I will risk doing something I normally don't--answering a question that I'm not quite sure that I know the answer, but I think it might be useful for the OP and other learners, so please be gentle with me a little this time.
(This doesn't mean that I think other answers are wrong. What I really want to do is to simplify the problem, and make the reading obvious.)
Children can look at a variety of pre-screened content online, but can’t search for specific topics, as they would for homework.
Should we read it as "Children can look at a variety of pre-screened content online, as they would for homework.", and take "but can’t search for specific topics" as something we can omit?
I think not. Why? Because, usually, we don't insert our 'after thoughts' in front of a conjunction.
Why so? Because it will confuse the reader (or the listener).
Your case is different from, say, "I like Jane--I told you before, right?--as much as John." (Because in this example, as is not a conjunction.)
So, how should we understand a sentence with multiple conjunctions?
My answer is we should read it sequentially; and make sense of the sentence by using the nearest part possible. This is essentially the same thing StoneyB wrote about. It is also exactly what we do when we solve which pronouns refer to which nouns1. Omissions (or ellipses) also work this way. Most of the times, it refers back, and the rest of the times, it refers forward.
1) For example, "We keep the ice-cream machine in the spare room. This is mainly used by children, incidentally."
"Now what do you think about this? I thought I'd get a job in Spain for six months, and then ..."
(Examples were taken from Practical English Usage by Michael Swan, entry 590.)

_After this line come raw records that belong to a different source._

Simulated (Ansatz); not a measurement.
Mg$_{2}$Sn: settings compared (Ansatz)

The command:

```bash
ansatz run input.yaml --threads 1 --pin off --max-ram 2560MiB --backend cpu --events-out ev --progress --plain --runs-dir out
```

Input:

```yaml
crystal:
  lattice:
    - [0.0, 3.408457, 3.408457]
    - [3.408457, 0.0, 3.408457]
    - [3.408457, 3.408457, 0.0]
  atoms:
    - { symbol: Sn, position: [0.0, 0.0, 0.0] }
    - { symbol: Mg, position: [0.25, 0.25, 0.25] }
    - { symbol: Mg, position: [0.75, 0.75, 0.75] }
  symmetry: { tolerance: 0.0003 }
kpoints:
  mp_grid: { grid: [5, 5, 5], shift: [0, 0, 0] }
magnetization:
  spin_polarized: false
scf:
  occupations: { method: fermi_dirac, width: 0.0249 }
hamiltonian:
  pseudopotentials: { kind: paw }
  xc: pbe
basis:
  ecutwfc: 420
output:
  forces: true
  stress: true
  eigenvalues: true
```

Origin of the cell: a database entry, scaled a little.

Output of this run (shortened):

To demonstrate how to read your example sentence, here is how I read it:
Children can look at a variety of pre-screened content online,
but [children] can’t search for specific topics,
as they would [search for specific topics] for homework.
The parts in brackets [...] were inserted to make the meanings clear.
This demonstrates two things:
- I read it sequentially, and
- I solved each missing part by using the nearest part possible.